While the state government’s pitch teams are busy crisscrossing the country scouring for investment, the Gujaratis — one of the oldest expatriate business communities to settle in the city — are in shift mode.
According to Shyam Asher of Hulchul, a Gujarati magazine, the number of Gujarati-speaking people — including Hindus, Jains, Parsis, Muslims and the Bohra and Khoja communities — in the city is dwindling, a trend that can be traced back to the late 1980s and early 90s. “We conducted a survey in February 1997 and there were around 70,000 Gujaratis in the city, down from over 1.5 lakh, 15 years ago. We don’t have the latest figures, but no one seems to have come into Calcutta in the past six years. There has been a steady exodus of Gujaratis out of Calcutta, though,” he adds. No one has the latest numbers, but guesstimates peg the population at around 50,000.

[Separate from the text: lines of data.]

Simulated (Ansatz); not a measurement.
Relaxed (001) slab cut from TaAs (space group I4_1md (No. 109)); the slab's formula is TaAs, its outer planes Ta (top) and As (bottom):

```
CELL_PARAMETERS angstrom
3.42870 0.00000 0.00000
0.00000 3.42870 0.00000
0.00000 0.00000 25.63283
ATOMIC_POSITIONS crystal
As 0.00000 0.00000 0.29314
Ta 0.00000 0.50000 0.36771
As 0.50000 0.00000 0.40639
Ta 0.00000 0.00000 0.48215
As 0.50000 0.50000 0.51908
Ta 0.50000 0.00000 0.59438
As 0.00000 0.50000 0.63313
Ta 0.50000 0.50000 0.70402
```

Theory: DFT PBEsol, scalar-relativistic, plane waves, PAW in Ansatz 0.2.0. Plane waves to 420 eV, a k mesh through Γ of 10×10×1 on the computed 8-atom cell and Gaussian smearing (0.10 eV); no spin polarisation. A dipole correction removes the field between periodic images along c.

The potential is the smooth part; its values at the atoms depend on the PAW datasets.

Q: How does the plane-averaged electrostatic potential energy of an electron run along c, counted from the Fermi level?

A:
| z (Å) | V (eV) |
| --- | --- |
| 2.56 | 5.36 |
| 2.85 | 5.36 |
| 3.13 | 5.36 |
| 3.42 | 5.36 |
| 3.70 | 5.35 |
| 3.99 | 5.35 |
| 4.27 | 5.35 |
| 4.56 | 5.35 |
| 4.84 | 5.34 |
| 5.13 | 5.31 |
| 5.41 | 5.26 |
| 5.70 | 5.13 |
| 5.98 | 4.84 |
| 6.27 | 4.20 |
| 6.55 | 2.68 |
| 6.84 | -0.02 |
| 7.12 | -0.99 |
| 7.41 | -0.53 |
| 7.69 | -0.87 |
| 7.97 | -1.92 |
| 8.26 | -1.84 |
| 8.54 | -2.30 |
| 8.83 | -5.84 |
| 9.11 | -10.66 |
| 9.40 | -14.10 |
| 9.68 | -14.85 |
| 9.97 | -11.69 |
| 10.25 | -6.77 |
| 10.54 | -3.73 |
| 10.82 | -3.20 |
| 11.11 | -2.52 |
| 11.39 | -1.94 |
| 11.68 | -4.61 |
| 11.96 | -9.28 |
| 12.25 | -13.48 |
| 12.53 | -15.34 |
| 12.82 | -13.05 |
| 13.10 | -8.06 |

Why are Gujaratis leaving the city they had once embraced as their home away from home? The common cause lies in the “lack of business opportunities” in the city and better growth prospects in their home state, neighbouring Maharashtra and southern cities like Bangalore and Chennai. Labour trouble is also cited as a reason behind the industrial stagnation and the subsequent exodus.
For Narendra Kapadia, vice-president of the 73-year-old Gujarat Club Calcutta, the present trend completes a full circle. “As per the history of our community in the state, people from Gujarat first came to Bengal during the time of Siraj-ud-Daula as cannon experts. It’s business that brought the community here and it’s an irony that today, they are leaving due to lack of opportunities.” The fact that the Gujaratis were always close to their roots has made the shifting process “smooth and easy”, feels Kapadia.
The community that dominated the Calcutta Stock Exchange once and also controlled much of the trade in jute, tea, coal, leather and textile and later diversified into manufacturing, finds little to latch on to, besides emotional ties. “My business partner chose to shut down operations in Calcutta due to labour trouble and lack of business and shifted to Mumbai five years back. My brother, Apurva, has also recently shifted base to Gujarat with his family,” confirms young entrepreneur Ketan Sanghvi, who deals in plastics. His father, Mangaldas Sanghvi, who migrated to Calcutta in the late 50s, speaks fluent Bengali, sings Rabindrasangeet, and is in no mood to move out of Calcutta.
It’s primarily the young who are eyeing the exit door, feels Heena Gorsia, secretary, Bhawanipur Gujarati Educational Society. “Despite strong bonding with the city, its culture and people, parents still prefer that their children settle outside Calcutta,” she concludes.